A drama familiar to those who follow development has been underway since F&T Group, United Construction and Development Group Inc. and Young Nian Group proposed their $1 billion project for 40 acres along the Flushing Creek in December.
The developers insist their project will be a win-win, touting job growth, a portion of units to be set aside at “affordable” rates and partnerships with local do-gooders in space that will be reserved for community groups. The development will pay $165 million in taxes per year, according to Helen Lee, executive vice president of F&T Group. She sees it as the next step in the evolution of Flushing, a mostly working-class hub of Asian culture.
On the other side, activists who say the project would worsen gentrification, raise rents and drive out locals.
“It’s ridiculous that we’re not talking about, how do we use the land that’s available to us to meet the needs of the community?” said William Spisak of the nonprofit Chhaya Community Development Corporation, which is suing over the project. “Instead, we’re talking about ‘How do we help developers make more money?’”
Declaring “Flushing is a neighborhood under siege,” the suit from Chhaya and other groups is demanding an “environmental review” of the project, a process that could draw out or derail the approval process.
During a February meeting of the local community board, protesters chanted “shame” at board members as they weighed the project, according to the Queens Daily Eagle.
“It’s irresponsible,” Lee said of the backlash. “If this project doesn’t get approved, think about how demoralizing that is. Everybody is just trying to make it work.”

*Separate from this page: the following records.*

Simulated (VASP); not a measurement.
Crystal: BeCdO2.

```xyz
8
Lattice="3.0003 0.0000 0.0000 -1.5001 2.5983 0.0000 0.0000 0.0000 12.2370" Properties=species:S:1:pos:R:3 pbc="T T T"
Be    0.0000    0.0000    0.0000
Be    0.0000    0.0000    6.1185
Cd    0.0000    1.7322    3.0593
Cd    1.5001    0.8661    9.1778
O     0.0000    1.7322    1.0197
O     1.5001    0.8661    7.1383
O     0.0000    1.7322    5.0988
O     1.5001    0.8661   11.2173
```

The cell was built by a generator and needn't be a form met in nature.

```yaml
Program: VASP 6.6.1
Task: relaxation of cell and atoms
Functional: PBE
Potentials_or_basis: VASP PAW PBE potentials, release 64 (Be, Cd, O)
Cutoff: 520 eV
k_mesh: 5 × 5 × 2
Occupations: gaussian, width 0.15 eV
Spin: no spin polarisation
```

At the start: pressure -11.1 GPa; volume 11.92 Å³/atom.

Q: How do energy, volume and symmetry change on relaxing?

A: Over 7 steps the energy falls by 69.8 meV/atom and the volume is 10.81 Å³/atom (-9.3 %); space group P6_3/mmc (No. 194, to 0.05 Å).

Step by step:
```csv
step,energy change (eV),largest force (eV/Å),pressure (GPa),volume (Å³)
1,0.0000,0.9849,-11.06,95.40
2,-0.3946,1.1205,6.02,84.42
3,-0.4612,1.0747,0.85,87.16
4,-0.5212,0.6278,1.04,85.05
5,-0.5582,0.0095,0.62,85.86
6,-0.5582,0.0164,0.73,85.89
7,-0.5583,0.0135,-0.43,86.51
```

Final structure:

For the developers to use a part of the waterfront that’s currently zoned for manufacturing, they need city approval. The local community board voted in favor of the project, the first in a long series of steps before it can start. But acting Queens Borough President Sharon Lee is against the development, and local Councilman Peter Koo is still on the fence.
“The waterfront project has many merits and we want to make it work,” Koo’s spokesman, Scott Sieber, said in a statement. “Right now, we’re still evaluating and working with stakeholders in hopes of creating a project that will bring the most benefits to our community.”
Final say rests with the City Council and Mayor de Blasio — which, based on their recent track record, could spell the project’s doom.
The Council dithered on Industry City’s rezoning application, prompting the developer to scrap its plans to turn 5.3 million square feet of warehouses into retail and office space last month. Industry City is expected to move ahead with less ambitious plans.
Last year, Council members lambasted Amazon’s plans for a new headquarters in Long Island City, Queens, helping push the tech giant to back out. After years of developer-friendly deals under the Bloomberg administration, city leaders voiced outrage over perks de Blasio and Gov. Cuomo had offered Amazon.
“If we end up having an anti-dynamic climate, a stagnation-oriented climate, then we won’t have the jobs and we won’t have the housing that New Yorkers need,” said Andrew Rein, president of the Citizens Budget Commission.
Council Speaker Corey Johnson, who vigorously opposed the Amazon headquarters, was non-committal on the Flushing project.
“Speaker Johnson will work closely with Council Member Koo to determine how to move forward should the [City Planning Commission] advance the application,” a Council spokesperson said in a statement.
Comment from De Blasio’s office was ambiguous, at best.
“Flushing deserves more jobs and open space as we rebuild a fairer and better city,” said mayoral spokesman Mitch Schwartz. “We’re looking closely at this plan as it moves through the land use review process.”
Setha Low, an urban anthropologist at the CUNY Graduate Center, sympathized with those who object to the Flushing project and said the city needs to rethink its approach to development.
“This is going to be a really hard time for the city,” she said, adding that the city should “put pressure on [developers] to come up with strategies for development that make sense for a place like New York. We’ve got a lot of creative people.”